By Vatican News staff reporter
In a dire warning, top UN officials told the Security Council on Friday that hundreds of thousands of people in Ethiopia’s Tigray region were facing famine and that another 1.8 million were on the brink of starvation.
Despite a unilateral ceasefire following months of conflict, concern was also voiced regarding the serious potential for further fighting.
Acting U.N. aid chief Ramesh Rajasingham told the council, in its first public meeting on the crisis, that the humanitarian situation in Tigray had "worsened dramatically" and that thousands of children were severely malnourished.
The Ethiopian government declared a unilateral ceasefire on Monday.
But the rebel Tigray Defense Force have vowed to fight on. There have also been reports of continued clashes as pressure builds internationally for all sides to pull back.
The fighting between the rebels and government forces has left thousands of people dead and more than two million people have been displaced.
U.S. Ambassador to the United Nations, Linda Thomas-Greenfield, called on the parties to the conflict to "seize this moment," warning that if they failed, there could be devastating consequences for Ethiopia and the Horn of Africa.
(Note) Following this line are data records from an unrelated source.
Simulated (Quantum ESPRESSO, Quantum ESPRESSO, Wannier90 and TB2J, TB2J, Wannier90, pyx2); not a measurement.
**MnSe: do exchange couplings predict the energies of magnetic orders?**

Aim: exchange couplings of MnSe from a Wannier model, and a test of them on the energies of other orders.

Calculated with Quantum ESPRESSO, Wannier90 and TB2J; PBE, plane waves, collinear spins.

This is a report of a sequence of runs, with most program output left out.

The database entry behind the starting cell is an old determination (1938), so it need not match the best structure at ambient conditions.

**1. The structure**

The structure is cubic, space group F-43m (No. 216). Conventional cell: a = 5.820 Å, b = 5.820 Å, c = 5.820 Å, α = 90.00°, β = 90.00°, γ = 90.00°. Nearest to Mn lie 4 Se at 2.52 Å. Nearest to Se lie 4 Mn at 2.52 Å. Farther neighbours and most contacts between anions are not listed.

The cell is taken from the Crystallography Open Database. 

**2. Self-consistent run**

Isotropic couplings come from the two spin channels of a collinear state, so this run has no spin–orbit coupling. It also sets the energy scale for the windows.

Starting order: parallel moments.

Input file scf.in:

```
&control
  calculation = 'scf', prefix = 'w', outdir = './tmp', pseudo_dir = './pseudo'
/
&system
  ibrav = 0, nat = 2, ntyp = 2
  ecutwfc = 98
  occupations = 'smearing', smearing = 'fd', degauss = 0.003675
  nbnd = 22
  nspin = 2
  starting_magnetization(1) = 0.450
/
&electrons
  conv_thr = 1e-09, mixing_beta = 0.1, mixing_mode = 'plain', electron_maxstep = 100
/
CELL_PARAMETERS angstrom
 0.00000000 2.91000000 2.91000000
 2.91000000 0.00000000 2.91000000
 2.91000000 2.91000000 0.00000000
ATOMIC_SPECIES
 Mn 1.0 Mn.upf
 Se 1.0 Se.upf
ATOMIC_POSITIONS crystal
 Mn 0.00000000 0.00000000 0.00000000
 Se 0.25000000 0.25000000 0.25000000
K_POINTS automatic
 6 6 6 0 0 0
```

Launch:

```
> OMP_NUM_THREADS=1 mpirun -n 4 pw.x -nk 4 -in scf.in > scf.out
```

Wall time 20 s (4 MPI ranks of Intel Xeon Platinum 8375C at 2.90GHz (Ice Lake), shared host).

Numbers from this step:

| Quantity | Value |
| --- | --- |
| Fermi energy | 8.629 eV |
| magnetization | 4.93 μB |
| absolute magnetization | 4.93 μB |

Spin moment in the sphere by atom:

Mr Rajasingham said the U.N. is planning to send convoys to hard-to-reach areas but the U.N. World Food Program only has enough food for one million people for one month in the Mekelle area.
It’s estimated that 5.2 million people need food aid.
As tensions continue, the UN is calling on “all armed and security actors” in Tigray to guarantee safe road access for humanitarian workers and supplies.